Elizabeth Warren is the just latest Democratic Party politician to benefit from the weaponization of identity politics against Bernie Sanders. Hillary Clinton promoted her identity as a woman to voters and touted the slogan “I’m with Her” on the 2016 campaign trail. It didn’t matter that WikiLeaks revealed a litany of crimes on Hillary Clinton’s record, including the theft of the primary from Sanders and the hundreds of thousands of dollars she collected in speeches to Wall Street. It also didn’t matter that Clinton admitted to holding “public and private” positions over email or that her political record is rife with favors to the rich and powerful. The weaponization of identity politics helped conjure the image that Clinton deserved political success because she was a woman, principles and politics notwithstanding.
That Warren is now the beneficiary of weaponized identity politics is nothing short of ironic. The Massachusetts Senator turned Democratic Party presidential hopeful has herself weaponized identity politics for her own gain. Warren received a tenured faculty position at Harvard Law School in 1993 and was labeled the first tenured “woman of color” faculty member at the institution. At the time, Harvard Law was under investigation for its discriminatory hiring practices. She further contributed to the embarrassing work of “Pow Wow Chow,” which featured plagiarized recipes written by white authors. Warren spent decades identifying as a Native American despite being wholesomely white. She “persisted” with her false identification as a Native American until the Native American community forced her to apologize in 2018.

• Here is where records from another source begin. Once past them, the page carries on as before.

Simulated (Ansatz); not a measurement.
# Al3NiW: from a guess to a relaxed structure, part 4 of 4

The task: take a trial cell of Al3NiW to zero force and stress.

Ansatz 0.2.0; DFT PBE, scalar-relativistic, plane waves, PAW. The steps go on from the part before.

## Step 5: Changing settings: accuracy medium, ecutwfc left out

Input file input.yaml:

Of course, pundits such as Emily Tisch Sussman are not interested in the cultural genocide that U.S. settler colonialism continues to commit against Native American communities. The condition of Native people does not win primaries or stop socialistic ideas from gaining popularity among the electorate. Elizabeth Warren’s political success in the Democratic Party primary, on the other hand, has the potential to accomplish both. Despite Wall Street’s concern about Warren’s campaign promise to rein in financial corruption, she is by far and away the preferred candidate over Bernie Sanders should Biden and the rest of the corporate-sponsored candidates fail to gain momentum. Thus, the corporate media is more than willing to weaponize identity politics to aid Warren’s campaign and thwart Bernie Sanders.
Bernie Sanders remains the most popular politician in the United States. Sanders reached one million individual donors faster than any politician in the history of U.S. presidential elections this September. And contrary to the “Bernie Bro” myth, Sanders’ support base is young and diverse. Warren took corporate money in her 2018 Senate campaign and then used a leftover 10.4 million dollars to finance her presidential run. Sanders is widely supported among Black voters, women voters, and voters from lower income and lower educated backgrounds. Warren, on the other hand, possesses a very white, upper class base. The weaponization of identity politics masks these facts and helps Warren retain an illusory identity as the female counterpart to Bernie Sanders.
Calling Sanders supporters sexist because they fail to support Warren ignores the real differences between the two candidates. In my last piece, I discussed their differences in the realm of social welfare policy. Warren stumps for means-tested policies that assist the few while Sanders advocates for universal policies that bring relief to the many. But there are other differences, too. Sanders and Warren are easily distinguished by their foreign policy agendas.
Warren is a war-hawk. She voted for Trump and Congress’ bloated $700 billion military budget in 2017. On the issue of Trump’s negotiations with Korea, Warren criticized the current administration from the right and has supported sanctions in numerous instances, including against Venezuela. While far from an anti-imperialist, Sanders has consistently voted against increases in the U.S.’ military budgets and has supported the Trump Administration in its negotiations with Korea. The key difference between Warren and Sanders’ foreign policy is that Warren wants to maintain U.S. hegemony and undying support for Israel abroad while Sanders wants to scale back the war machine to fund the needs of workers in the United States.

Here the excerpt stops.